Mon 24 Oct 2016
The Romanian ‘New Wave’ is not that new any longer. For the last decade Romanian directors succeeded to surprise viewers and juries with their films dealing with hardships of life under the Communist dictatorship, and about the period that followed immediately, a time that carried the sequels of the dictatorship in the difficult transition that the country has undergone. It’s kind of a revenge and recovery both from an artistic but also an attitude point of view, because Romanian cinema was deeply affected by censorship, and the directors of the previous generations enjoyed less freedom than their colleagues in other former Communist countries, having to either compromise, or had their movies severely chopped of, if not simply interdicted. The result was that with very few exceptions both the value and the message of the Romanian films before 1989 was null. More than a decade had to pass, and a new generation of film makers to appear in order to fix and start the recovery process. Results are however briliant. Cristian Mungiu is one of the best representatives of the new school of directors, maybe the best. All his projects are followed with interest, and they do not disappoint, including ‘Bacalaureat’ (Graduation)
Interestingly enough, the films are differently perceived by the Romanian and foreign audiences, and this was clear in the reception and commentaries at the Haifa International Film Festival where I saw the film, as well as in the questions that lead role actor Adrian Titieni was asked from the audience after the screening. He was quite careful in pointing that the film should be taken as what it is, meaning one film representing maybe one facet of the Romanian reality, but not all of it.

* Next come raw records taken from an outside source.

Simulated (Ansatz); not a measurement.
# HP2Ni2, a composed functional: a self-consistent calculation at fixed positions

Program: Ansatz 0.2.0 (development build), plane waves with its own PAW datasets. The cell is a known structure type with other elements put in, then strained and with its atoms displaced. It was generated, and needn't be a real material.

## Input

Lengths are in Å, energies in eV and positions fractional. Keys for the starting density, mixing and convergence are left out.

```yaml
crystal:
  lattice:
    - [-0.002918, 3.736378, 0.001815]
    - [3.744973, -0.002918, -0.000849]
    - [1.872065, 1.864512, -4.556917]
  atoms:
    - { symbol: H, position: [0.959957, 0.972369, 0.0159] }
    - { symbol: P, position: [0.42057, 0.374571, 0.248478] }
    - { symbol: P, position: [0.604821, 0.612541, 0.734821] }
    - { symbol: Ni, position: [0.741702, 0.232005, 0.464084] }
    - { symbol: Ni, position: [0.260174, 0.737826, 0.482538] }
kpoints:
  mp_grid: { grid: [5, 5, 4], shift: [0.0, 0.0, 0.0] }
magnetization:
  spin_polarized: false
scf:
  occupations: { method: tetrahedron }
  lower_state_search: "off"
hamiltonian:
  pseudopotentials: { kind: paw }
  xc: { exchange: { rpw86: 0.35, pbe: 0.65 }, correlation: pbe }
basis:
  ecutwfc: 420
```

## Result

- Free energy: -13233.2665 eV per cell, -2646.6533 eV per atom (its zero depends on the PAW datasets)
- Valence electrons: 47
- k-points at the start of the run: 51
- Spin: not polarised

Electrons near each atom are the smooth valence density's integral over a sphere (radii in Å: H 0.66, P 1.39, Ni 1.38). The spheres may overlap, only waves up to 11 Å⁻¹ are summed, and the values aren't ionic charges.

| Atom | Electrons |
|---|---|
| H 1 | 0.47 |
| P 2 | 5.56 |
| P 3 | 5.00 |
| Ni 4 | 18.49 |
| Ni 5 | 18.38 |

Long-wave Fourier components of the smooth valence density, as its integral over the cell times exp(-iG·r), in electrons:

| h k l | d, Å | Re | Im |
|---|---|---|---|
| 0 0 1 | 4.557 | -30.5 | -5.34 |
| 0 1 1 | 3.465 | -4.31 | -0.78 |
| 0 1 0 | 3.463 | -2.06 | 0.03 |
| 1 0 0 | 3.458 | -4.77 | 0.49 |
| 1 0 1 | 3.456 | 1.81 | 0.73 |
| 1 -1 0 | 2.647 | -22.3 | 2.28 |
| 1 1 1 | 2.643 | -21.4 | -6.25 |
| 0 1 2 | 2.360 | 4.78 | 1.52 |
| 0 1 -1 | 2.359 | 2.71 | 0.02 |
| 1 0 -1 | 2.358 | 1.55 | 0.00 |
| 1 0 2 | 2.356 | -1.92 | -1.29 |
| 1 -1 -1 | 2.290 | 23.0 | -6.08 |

There are two main themes in the film: First it’s about the generation gap, about parents sacrificing everything for what they perceive as best for their kids – but is this ‘everything’ the best or even good? Same as in 4 Months, 3 Weeks and 2 Days, the film that brought him the Palme d’Or, the hero of Mungiu’s latest film crosses the borders of law and buries his own moral rules in order to help. It’s just that here it’s not about helping the best friend, but his own kid (same them as in another Romanian production that I liked – Child’s Pose) but by doing this he becomes the master of her destiny – is this really for her good? His goal is to save her from the generalized atmosphere of corruption, from the endless chain of relations the Romanian society and life seem to be built upon, but in order to save her from the system he needs to become part of it. This is the second important theme. The Romanian director seems to look around in anger, at his own broken dreams, at the lost opportunities of his generation who could have made a difference but did not have the courage to do it, ending in compromise.
The role of Adrian Titieni is very similar with the one in Illegitimate which I had seen in the previous evening at the festival, but more complex, and the direction style is very different. Mungiu seems to control very tight his actors and makes sure that all intended nuances are there, while Adrian Sitaru, the director of Illegitimate gave much more freedom to the actors, who could improvise and build their own version of the characters. The result is impressing in both movies, confirming Titieni as one of the best film actors of his generation.
Interestingly enough, the two movies end both in similar manners, with a still snapshot photo – in this case the traditional picture of the high-school class at the end of the graduation ceremony. Everybody smiles to the future, but what all the film told us is that the future is uncertain. Will the next generation have the courage and the luck to be the generation of the change?